Calif. Attorney General Jerry Brown, right, who is running for Calif. Governor as a Democrat and Sen. Barbara Boxer, (D-Calif.), left, who is running for reelection, hug at a rally in Oakland, Calif., Monday, Nov. 1, 2010. Brown is running against former eBay CEO Meg Whitman. Boxer is running against former Hewlett-Packard CEO Carly Fiorina. (AP Photo/Paul Sakuma)
Word began to spread Tuesday that Gov. Jerry Brown has a possible Plan B if Republicans refuse to agree to add his temporary tax extensions to the ballot: using the initiative process to extend the taxes directly.
To be clear, that means the governor -- or more likely his labor allies -- would act without the legislature and gather signatures on one or more ballot initiatives to raise the revenues he wants for his budget plan. Brown, according to reports, is more likely to pursue an initiative than he is to have the legislature add a measure altering a previous initiative to the ballot by majority vote, because of possible legal challenges to such a manuever.

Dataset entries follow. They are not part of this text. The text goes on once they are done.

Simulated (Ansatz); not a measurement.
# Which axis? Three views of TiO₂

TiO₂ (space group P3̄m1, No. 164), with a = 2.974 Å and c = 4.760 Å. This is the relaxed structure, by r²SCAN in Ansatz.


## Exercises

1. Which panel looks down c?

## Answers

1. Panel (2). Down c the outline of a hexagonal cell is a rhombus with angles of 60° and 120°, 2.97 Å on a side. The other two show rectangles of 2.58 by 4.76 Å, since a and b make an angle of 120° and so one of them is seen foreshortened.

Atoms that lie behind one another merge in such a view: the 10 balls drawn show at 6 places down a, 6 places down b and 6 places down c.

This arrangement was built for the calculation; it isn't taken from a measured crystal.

It's far from clear such a plan is real. It's quite possible that Brown's allies are floating it as a way of encouraging Republicans to make a deal to put the measure on directly. GOP legislators won't be able to extract any concessions from Brown if the governor ends negotiations with them and acts unilaterally with an initiative. He won't need them on the initiative front.
You'll hear much about the political and fiscal drawbacks of an initiative strategy. On the political side, Brown and the Democrats would not be able to point to Republican support for an initiative (as they would have for a ballot measure placed on the ballot with GOP votes). In addition, an initiative would need months to qualify for the ballot, which means a special election to approve it would be called for November, instead of June (as Brown had wanted for the temporary tax extensions). Brown is popular with the public now, but he may be far less popular by the fall. And since the current temporary taxes expire with the end of the current fiscal year in June, Brown will have trouble arguing that what he is proposing are merely extensions of existing taxes originally approved in 2009. Opponents will label them new tax increases--a designation that voters don't seem to like in polls.
The timing of the initiative also creates fiscal troubles. Brown's plan depends on having the tax revenues for income, sales and vehicles beginning July 1. Instead he'll lose that revenue for at least a few months, even if an initiative succeeds.
On the other hand, an initiative would give Brown the vote he can't get Republicans to give him. And he could make a very credible case that he tried to work with Republicans on a compromise, and they wouldn't go along. The initiative also would show Brown's union backers that he's doing everything he can to get them what they want -- an up-or-down vote on taxes without any Republican "reforms" (Like pensions) that labor doesn't like. I described the political advantages to Brown of giving labor what it wants in a recent piece in the Daily Beast.